On Wednesday, Bernie Sanders had lunch at the Chieftain, a cozy pub near the San Francisco Chronicle. In days gone by, it served as a lunch spot for parched journalists. Earlier, Sanders had addressed a rally in San Jose; he had another scheduled in Vallejo, California, that night. When he exited the Chieftain by a back door onto Howard Street, passers-by shouted out his name.
A man who hailed Sanders as his "hero" asked the Democratic presidential hopeful to pose for a photo. There were more selfies with more fans who could not believe their luck in stumbling upon a potential president. No jacket, no tie, two pens in his shirt pocket, Sanders took his time heading toward the motorcade.
I had raced down Fifth Street to catch the scene. After all, how often do San Franciscans have a chance to see one of the three top remaining candidates in a presidential race mingling with strangers? Supporters didn't have to pay $250 to $27,000 for a ticket that would put them in a banquet hall with front-running Democratic presidential candidate Hillary Clinton. Clinton also has held some rallies open to the public and free, but her modus operandi is hardly strictly grass-roots.
In those few moments, it was easy to see why Sanders has caught on with young voters. As Sanders told Chronicle staff writer Joe Garofoli on Wednesday, "if you want a candidate who is out working and speaking with people rather than hanging out raising money from millionaires, I think the choice is pretty clear."
The choice between Sanders and Clinton is stark: Rumpled versus professionally styled. Poll-defying versus poll-tested. "One of the poorer members of the U.S. Senate" versus one half of a $111 million-net-worth couple. Insurgency versus establishment. Enthusiasts versus operatives.

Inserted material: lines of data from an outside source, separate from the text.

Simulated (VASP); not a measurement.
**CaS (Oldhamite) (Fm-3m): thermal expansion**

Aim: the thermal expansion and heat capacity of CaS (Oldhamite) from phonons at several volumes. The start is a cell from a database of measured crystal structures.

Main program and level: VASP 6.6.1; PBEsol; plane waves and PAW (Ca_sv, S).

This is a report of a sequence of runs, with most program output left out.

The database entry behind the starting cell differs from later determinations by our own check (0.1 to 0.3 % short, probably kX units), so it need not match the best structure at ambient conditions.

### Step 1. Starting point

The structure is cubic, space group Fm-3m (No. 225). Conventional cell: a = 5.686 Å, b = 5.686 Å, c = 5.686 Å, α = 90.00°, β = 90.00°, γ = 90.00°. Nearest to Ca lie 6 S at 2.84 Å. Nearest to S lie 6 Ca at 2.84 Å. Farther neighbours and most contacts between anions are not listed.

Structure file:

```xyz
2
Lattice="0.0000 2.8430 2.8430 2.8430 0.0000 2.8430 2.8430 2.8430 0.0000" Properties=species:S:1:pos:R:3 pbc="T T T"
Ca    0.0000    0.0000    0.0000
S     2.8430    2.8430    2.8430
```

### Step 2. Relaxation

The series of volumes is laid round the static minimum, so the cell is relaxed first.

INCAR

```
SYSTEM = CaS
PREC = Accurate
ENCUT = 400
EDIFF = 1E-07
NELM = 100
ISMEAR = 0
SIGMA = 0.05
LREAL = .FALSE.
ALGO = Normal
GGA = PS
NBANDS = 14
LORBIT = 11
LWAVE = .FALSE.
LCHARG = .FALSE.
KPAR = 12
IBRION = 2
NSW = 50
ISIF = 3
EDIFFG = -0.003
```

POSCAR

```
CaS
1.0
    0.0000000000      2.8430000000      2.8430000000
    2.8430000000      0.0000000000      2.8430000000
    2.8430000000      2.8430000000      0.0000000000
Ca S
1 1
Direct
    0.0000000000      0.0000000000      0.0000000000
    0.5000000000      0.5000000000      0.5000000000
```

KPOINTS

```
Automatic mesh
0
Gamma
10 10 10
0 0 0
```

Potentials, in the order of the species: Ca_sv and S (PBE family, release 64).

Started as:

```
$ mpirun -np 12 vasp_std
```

At the Chronicle editorial board this month, Sanders was personable, but he was disappointing on substance. And it had happened before.
On April 1, Sanders met with the New York Daily News editorial board. He stumbled over questions about how he would break up the big banks. "How you go about doing it is having legislation passed or giving the authority to the secretary of treasury to determine, under Dodd-Frank, that these banks are a danger to the economy over the problem of too-big-to-fail," he answered. Probed further, Sanders said he didn't know whether the Federal Reserve has the authority to break up the banks, but he thought the administration "can have" that power. In other words, he had given little thought to the mechanics and had no plan to execute his big dream. He failed to demonstrate even the slightest understanding as to which agencies have the authority to do what he wants done or how a bank breakup might affect the economy of (say, just for the sake of argument) New York.
The Washington Post's Chris Cillizza described the meeting as "pretty close to a disaster," with "the Daily News pressing Sanders for specifics and asking him to evaluate the consequences of his proposals, and Sanders, largely, dodging as he sought to scramble back to his talking points."
By the time Sanders made it to San Francisco, he was on notice that editorial boards expect more thoughtful answers. He had more than a month to bone up on his signature issue. But when the Chronicle's business editor, Owen Thomas, asked Sanders whether he would break up Wells Fargo, Sanders said he could not answer definitively. He moved to his talking points — "three out of four of the largest banks today are bigger than they were when we bailed them out because they were too big to fail" — railing against the revolving door. He asserted that Section 121 of Dodd-Frank gives the treasury secretary the power to "determine which banks, if they failed, could cause systemic damage to our economy" and that he "would break them up." But according to Fortune magazine, that provision gives that authority to a large board on which the treasury secretary sits.
Maybe it's just me, but shouldn't a man who has been railing against the big banks from sea to shining sea know which banks are so big that he would have to sic the government on them to pare them down to size? Sanders boasted that he would not name a treasury secretary who has worked at Goldman Sachs. The question is: Would he appoint someone who understands how Goldman Sachs works?
Likewise, Sanders had no real plan to work with Congress to push through the legislation to advance his revolutionary goals. He said he has learned that it is impossible to work with Republicans. But no worries. If voters send him to the White House, then there will be a "political revolution" that pressures Congress to work with him.
That tells me that if elected, Sanders is destined to fail.
He hits Clinton for being too close to Goldman Sachs — and he's right. So how does he work with Democrats in Congress?
I've talked to people who watched the video of Sanders meeting with the Chronicle editorial board. They have asked me why campaign staffers didn't do a better job of prepping the candidate. Actually, that should not be necessary. Sanders has been a member of Congress since 1991. Income inequality is his pet issue. He should not need staff to explain to him what banks are doing wrong and what the government can do to correct the imbalance.
Electing Sanders to fix what ails Wall Street would be like hiring me to fix your car.